Patrick Ishmael blogs about the ever-changing job-creation claims for the proposed tax credits for the so-called Aerotropolis warehouse project at Lambert Airport. The current claim from the St. Louis Regional Chamber and Growth Association (RCGA) is that the tax credits would lead to the creation of 29,000 or so jobs.
The RCGA's analysis makes just about every classic error typical of this variety of economic impact study. For one, it assumes that the project will be a roaring success: Not only would the credits be fully subscribed, but the resulting warehouse space would be pretty much fully utilized, despite the glut of warehouse space in the area already. That assumption at least has the virtue of being a theoretical possibility, even if it is extremely remote.

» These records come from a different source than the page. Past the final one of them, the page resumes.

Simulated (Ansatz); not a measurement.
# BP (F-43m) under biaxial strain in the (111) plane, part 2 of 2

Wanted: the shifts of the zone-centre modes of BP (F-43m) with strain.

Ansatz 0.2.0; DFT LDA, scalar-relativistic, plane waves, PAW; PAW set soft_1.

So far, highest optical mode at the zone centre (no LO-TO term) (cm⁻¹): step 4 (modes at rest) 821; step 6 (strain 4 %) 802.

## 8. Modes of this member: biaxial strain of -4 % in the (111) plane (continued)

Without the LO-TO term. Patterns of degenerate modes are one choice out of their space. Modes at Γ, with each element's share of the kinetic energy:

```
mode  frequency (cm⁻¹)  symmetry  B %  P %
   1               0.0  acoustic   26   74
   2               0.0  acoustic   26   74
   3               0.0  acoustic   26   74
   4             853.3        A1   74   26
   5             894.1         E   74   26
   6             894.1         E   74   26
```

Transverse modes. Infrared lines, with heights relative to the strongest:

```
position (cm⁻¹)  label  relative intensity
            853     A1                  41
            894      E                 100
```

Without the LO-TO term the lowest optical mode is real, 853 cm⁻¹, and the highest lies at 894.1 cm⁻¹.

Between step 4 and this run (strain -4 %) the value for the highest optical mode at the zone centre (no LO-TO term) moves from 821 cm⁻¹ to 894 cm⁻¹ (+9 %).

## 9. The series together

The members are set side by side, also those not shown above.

The most egregious error the study makes, which cannot possibly be true, is that the resources used to construct and staff the warehouses would not have been used to do anything else (i.e., the project has no opportunity costs). But all of the capital, land, steel, manpower, equipment, etc. that would be involved in the project needs to come from somewhere. Specifically, these resources would be drawn from other projects and activities elsewhere in the local economy, thereby reducing employment in other sectors. It is the existence of these opportunity costs that make it very unlikely that the Aerotropolis credits would have anything like their projected impact. In fact, nearly every independent study on state tax credits finds a zero or negligible impact on local employment.